Valid certificate is anything you trust. Any CA which you can trust is no more or less secure than the one you get from LE, so for the private network you can just happily sign your own certificates and just distribute the CA to your devices.
Valid certificate is anything you trust. Any CA which you can trust is no more or less secure than the one you get from LE, so for the private network you can just happily sign your own certificates and just distribute the CA to your devices.
Ubuntu or something based on it
I would not recommend ubuntu, specially on this case. System updates, snapd mostly, have gone downhill and it’s nearly impossible to avoid reboots for extended periods. Debian seems to be still as solid as it’s always been.
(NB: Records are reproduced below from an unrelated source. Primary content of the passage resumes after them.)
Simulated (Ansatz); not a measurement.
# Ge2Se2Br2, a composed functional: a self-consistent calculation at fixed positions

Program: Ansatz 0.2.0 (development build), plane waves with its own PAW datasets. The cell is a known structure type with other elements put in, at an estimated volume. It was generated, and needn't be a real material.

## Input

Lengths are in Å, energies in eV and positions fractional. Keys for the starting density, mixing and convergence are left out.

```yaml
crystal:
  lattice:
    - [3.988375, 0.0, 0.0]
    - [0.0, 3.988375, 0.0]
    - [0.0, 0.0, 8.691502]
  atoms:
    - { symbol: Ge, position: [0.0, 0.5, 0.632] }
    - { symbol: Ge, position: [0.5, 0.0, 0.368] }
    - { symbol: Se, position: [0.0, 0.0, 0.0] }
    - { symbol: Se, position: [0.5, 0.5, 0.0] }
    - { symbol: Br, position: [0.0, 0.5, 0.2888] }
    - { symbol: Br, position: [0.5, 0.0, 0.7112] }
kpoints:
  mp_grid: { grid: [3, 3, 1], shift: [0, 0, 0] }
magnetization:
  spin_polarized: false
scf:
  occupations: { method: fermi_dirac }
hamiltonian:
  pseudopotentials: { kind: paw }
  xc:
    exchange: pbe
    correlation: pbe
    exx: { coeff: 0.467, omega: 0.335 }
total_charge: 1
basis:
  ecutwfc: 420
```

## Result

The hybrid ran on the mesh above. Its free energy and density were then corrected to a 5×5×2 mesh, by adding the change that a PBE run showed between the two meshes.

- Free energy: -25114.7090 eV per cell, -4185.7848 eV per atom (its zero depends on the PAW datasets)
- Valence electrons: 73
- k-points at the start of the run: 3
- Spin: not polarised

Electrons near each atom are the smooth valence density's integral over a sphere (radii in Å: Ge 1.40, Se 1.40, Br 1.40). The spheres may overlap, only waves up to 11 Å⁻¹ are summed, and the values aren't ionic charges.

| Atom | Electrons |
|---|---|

Laptops use lithium-ion batteries and (at least your Average Joe’s and majority of commercial units too) UPS uses sealed Lead Acid. If lithium ion battery goes belly up it’ll burn your house down. If lead acid battery does the same, at worst, it’ll leak a bit of corrodive fluids to whatever it’s on top of.
There’s commercial size li-ion UPS’s too, but they require quite a lot of hardware around them to be used safely. Search from youtube (or whatever you like) a cell phone battery explosion and then scale that up to a fridge-sized cell-phone. It’s quite a bit of steel and concrete to contain that amount of energy. And the funny thing about li-ion fires is that lithium ions reacts quite violently with water and the battery contains all the chemicals to keep the fire going, oxygen included.
So, yeah, UPS is a whole another thing to manage than a laptop battery.
If you can’t access the hardware physically and you don’t have someone on site who can work on it, just drop the idea and get a VPS or whatever cloud based. No matter what hardware you plan to use. Anything and everything can happen. Broken memory module, odd power surge, rodents or bugs messing up with the system, moisture or straight up water leak corroding something, fan failure overheating the thing and so on.
There’s only one single fact on the business that I’ve learned over 20something years I’ve been working with IT: All hardware fails. No exceptions. The only question is ‘when’. And when the time comes you need someone to have physical access to the stuff.
I mean, sure, your laptop might run just fine for several years without problems or it might have shipping damage over that 3000km and it’ll break in a week. In either case, unless you have someone hands on the machine, it’s not going to do much.
True. And there’s also a ton of devices around which don’t trust LetsEncrypt either. There’s always edge cases. For example, take a bit older photocopier and it’s more than likely that it doesn’t trust on anything on this planet anymore and there’s no easy way to update CA lists even if the hardware itself is still perfectly functional.
That doesn’t mean that your self-signed CA, in itself, would be technically any less secure than the most expensive Verisign certificate you can find. And yes, there’s a ton of details and nuances here and there, but I’m not going to go trough every technical detail about how certificates work. I’m not an expert on that field by any stretch even if I do know a thing or two and there’s plenty of material online to dig deep into the topic if you want to.